10x: Logging at Clay.io

logstash logo

Managing 20+ servers as a small team is no easy task, and when things go wrong (they always do) figuring out what happened quickly is essential. Of course we can't ssh into each machine, that would take ages, so instead we use Logstash to aggregate our logs.

This is the second post in my 10x series, and if you missed last episode: Architecture at Clay.io.

Logstash overview

Logstash deployments have two parts. The aggregate server (or cluster), and the client servers. The aggregate server runs the main logstash binary, while the client servers run logstash-forwarder to ships logs to the logstash instance. Here is a diagram of our setup:

scribe

Note that logstash-forwarder doesn't rotate logs. Log rotation is the process of storing older logs (usually compressed) into buckets (either of size or by date) and then eventually expiring them. The (aptly named) tool for the job here is the logrotate linux utility.

Investigating logs

kibana

The logstash daemon runs ElasticSearch and Kibana to analyze logs. You can apply many filters and create complex queries into your log data this way because of ElasticSearch.

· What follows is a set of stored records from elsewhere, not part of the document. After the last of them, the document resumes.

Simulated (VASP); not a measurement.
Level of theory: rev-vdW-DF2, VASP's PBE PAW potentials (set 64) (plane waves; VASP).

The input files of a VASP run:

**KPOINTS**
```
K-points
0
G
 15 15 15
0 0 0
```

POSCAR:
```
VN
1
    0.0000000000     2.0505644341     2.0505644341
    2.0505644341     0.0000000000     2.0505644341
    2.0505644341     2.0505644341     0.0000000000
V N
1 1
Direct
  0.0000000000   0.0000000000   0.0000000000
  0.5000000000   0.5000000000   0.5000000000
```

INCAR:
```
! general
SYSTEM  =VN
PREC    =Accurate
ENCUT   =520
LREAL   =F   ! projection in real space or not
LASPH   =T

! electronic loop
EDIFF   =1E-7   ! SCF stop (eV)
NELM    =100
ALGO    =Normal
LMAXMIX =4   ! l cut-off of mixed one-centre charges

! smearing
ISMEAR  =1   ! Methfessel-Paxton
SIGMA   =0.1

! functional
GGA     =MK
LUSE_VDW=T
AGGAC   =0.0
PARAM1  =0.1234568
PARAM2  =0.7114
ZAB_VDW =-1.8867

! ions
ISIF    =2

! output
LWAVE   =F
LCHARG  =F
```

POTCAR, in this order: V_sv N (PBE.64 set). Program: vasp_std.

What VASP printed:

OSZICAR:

Note that you cannot expose ElasticSearch ports publicly or your server will get hacked (!). This happened to us, and our solution was to move our infrastructure to Amazon VPC so that the only way to get to the logs is to be inside of our privileged network.

Journalist + Scribe

At Clay.io we have open-sourced our Docker containers so that anyone can deploy a distributed logging system themselves in just a few seconds.

Logstash Server: clay/journalist-public
Logstash-forwarder Server: clay/scribe-public

Good Luck!